Personal perestroika

Personal perestroika

The much lauded documentary ‘My Perestroika’ will be shown in Moscow next week.

Published: December 12, 2012 (Issue # 1739)


COURTESY OF RED SQUARE PRODUCTIONS

‘My Perestroika’ follows the lives of five ordinary Russians.

“My Perestroika,” a documentary by Robin Hessman that has had huge success in the United States, had its Russian premiere Saturday in Moscow and will be shown again next week. The film looks at five ordinary Russians living in extraordinary times. Hessman, who was in Moscow for the premiere, spoke to The St. Petersburg Times about the film.

Q: How did the idea itself emerge?

A: I arrived in the Soviet Union in 1991 when I was 18, went to VGIK [film school] and worked as a producer for “Ulitsa Sezam,” the Russian “Sesame Street,” so my entire early adult life was spent here. I neither had a Soviet childhood nor a Russian family background, but the generation shown in the film was really the generation that I joined when I moved here. These people had completely normal Soviet childhoods, and they were teenagers struggling with their own identity just when everything started to change: When Gorbachev came, when the foundation started to shake, when everyone started questioning things that were taken for granted. These huge political and historical waves are often examined abstractly from more of a geopolitical point of view. When I came back to the U.S. I was surprised and a little disappointed that despite the end of the Cold War and despite the rising of the Iron Curtain, there was still such superficial information about how things in the first 10 years in Russia had gone. I was asked questions about Russians that I could have answered in ten different ways. So I started thinking of this film as an idea. By telling the story through ordinary people I was hoping to show the diversity of opinions.

Q: The film does not resemble a guide to Russian history for foreigners.

A: I hoped that the film might give the American audience an experience of being here for a while, sitting at the kitchen table having tea with these people. But over the years and years of filming and talking to my Russian friends I realized that I wanted to make a film for them to watch and enjoy as well, so it wasn’t just for outsiders. That made the editing more complicated, to make it not too simplified for them and not too complicated for people who don’t know anything about the country.

Q: How was the film received in the U.S.?

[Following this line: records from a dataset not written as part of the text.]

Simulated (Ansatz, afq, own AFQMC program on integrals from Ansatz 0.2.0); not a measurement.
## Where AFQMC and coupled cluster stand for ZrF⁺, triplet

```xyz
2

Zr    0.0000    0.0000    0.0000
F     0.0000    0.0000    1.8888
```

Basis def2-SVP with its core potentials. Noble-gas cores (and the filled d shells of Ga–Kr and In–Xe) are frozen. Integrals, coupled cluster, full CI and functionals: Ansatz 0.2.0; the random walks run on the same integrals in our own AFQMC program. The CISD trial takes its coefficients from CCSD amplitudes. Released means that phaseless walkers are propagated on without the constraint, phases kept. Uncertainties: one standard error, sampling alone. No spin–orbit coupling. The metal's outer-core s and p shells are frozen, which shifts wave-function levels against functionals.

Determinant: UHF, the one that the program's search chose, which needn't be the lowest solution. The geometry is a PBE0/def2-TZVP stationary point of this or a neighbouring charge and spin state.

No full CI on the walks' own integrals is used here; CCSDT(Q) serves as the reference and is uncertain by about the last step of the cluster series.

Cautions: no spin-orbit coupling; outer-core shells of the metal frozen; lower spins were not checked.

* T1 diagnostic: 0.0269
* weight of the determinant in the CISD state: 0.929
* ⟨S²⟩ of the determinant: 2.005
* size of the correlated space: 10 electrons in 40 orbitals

A: It was shown in more than 70 cities around the U.S., and we were surprised how enthusiastic people were about it — both the Americans and former Russian immigrants who even took their children to the movie theaters to show how their early years in the Soviet Union had been.

“My Perestroika” is shown in Russian with English subtitles. It will next be shown in Moscow on Dec. 17 at 7 p.m. at the Sakharov Center. 57 Zemlyanoi Val, building 6, Moscow.